Appeal from a judgment of the City Court of Mount Vernon, Westchester County (Mark Gross, J.), rendered January 11, 2010.
Appellate Term, Second Department
Published by New York State Law Reporting Bureau pursuant to Judiciary Law § 431.
This opinion is uncorrected and will not be published in the printed Official Reports.
PRESENT: TANENBAUM, J.P., LaCAVA and IANNACCI, JJ
The judgment convicted defendant, upon his plea of guilty, of criminal contempt in the second degree.
ORDERED that the judgment of conviction is affirmed.
Defendant's contention that his plea was not voluntary is unpreserved for appellate review since defendant did not move to withdraw his plea or vacate the judgment of conviction on this ground (see People v Shell, 73 AD3d 1095 ; People v Wynn, 40 AD3d 893 ). Also, the narrow exception to the preservation requirement is inapplicable as defendant's statements during his plea allocution neither cast doubt on his guilt nor call the voluntariness of his plea into question (see People v Lopez, 71 NY2d 662, 666 ). In any event, we note that "there is no requirement for a uniform mandatory catechism of pleading defendants" (People v Seeber, 4 NY3d 780, 781 ), and that the City Court advised defendant that by pleading guilty he would waive his right to remain silent and inquired if defendant had had sufficient opportunity to discuss the plea and its consequences with his attorney. A review of the record indicates that the City Court properly accepted defendant's plea, which was knowingly, voluntarily and intelligently made (see People v Seeber, 4 NY3d at 781; People v Sparrow, 30 Misc 3d 130[A], 2010 NY Slip Op 52312[U] [App Term, 9th & 10th Jud Dists 2010]).

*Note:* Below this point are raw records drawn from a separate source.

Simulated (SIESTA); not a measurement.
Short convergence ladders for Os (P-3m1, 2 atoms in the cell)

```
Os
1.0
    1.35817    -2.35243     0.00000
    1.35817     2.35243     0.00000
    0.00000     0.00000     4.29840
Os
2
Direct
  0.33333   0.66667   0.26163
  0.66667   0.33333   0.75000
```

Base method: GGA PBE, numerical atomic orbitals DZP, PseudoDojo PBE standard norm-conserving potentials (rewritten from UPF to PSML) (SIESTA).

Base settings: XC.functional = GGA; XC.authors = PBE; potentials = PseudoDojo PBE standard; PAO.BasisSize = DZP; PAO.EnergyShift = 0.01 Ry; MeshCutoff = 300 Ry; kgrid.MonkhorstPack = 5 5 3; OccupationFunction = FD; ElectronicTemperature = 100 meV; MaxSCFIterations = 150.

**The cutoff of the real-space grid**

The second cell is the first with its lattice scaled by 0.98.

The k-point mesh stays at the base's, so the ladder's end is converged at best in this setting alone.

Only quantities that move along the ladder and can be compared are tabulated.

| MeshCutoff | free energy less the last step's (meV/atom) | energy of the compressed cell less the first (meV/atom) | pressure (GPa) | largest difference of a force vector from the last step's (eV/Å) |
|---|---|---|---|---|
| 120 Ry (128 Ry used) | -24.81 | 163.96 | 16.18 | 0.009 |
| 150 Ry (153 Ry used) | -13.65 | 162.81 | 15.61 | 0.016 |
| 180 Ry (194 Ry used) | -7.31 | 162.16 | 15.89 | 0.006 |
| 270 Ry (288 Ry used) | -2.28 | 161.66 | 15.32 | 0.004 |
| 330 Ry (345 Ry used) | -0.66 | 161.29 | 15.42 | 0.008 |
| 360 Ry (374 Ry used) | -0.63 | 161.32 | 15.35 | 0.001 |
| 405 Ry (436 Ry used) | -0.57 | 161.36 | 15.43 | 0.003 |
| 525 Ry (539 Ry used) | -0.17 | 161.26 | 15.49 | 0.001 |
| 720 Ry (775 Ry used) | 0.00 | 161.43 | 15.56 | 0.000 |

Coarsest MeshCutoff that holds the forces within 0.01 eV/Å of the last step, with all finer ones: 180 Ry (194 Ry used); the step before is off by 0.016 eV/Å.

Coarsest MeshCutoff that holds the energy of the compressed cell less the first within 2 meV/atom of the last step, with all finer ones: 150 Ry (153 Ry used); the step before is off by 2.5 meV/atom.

Defendant's contention that he was deprived of the effective assistance of counsel rests mainly on matter dehors the record, which cannot be reviewed on direct appeal (see People v Ali, 55 AD3d 919 ; People v DeLuca, 45 AD3d 777 ). To the extent this contention is reviewable on direct appeal, the record indicates that defendant's counsel provided meaningful representation in accordance with the state standard (see NY Const, art I, § 6; People v Ford, 86 NY2d 397 ; People v Johnson, 71 AD3d 1048 ). Moreover, counsel's performance could not be characterized as either deficient or prejudicial to defendant and, thus, was also in accordance with the federal standard (see US Const Amend VI; Strickland v Washington, 466 US 688 ; People v Garrett, 68 AD3d 781 ).
Accordingly, the judgment of conviction is affirmed.
Tanenbaum, J.P., LaCava and Iannacci, JJ., concur.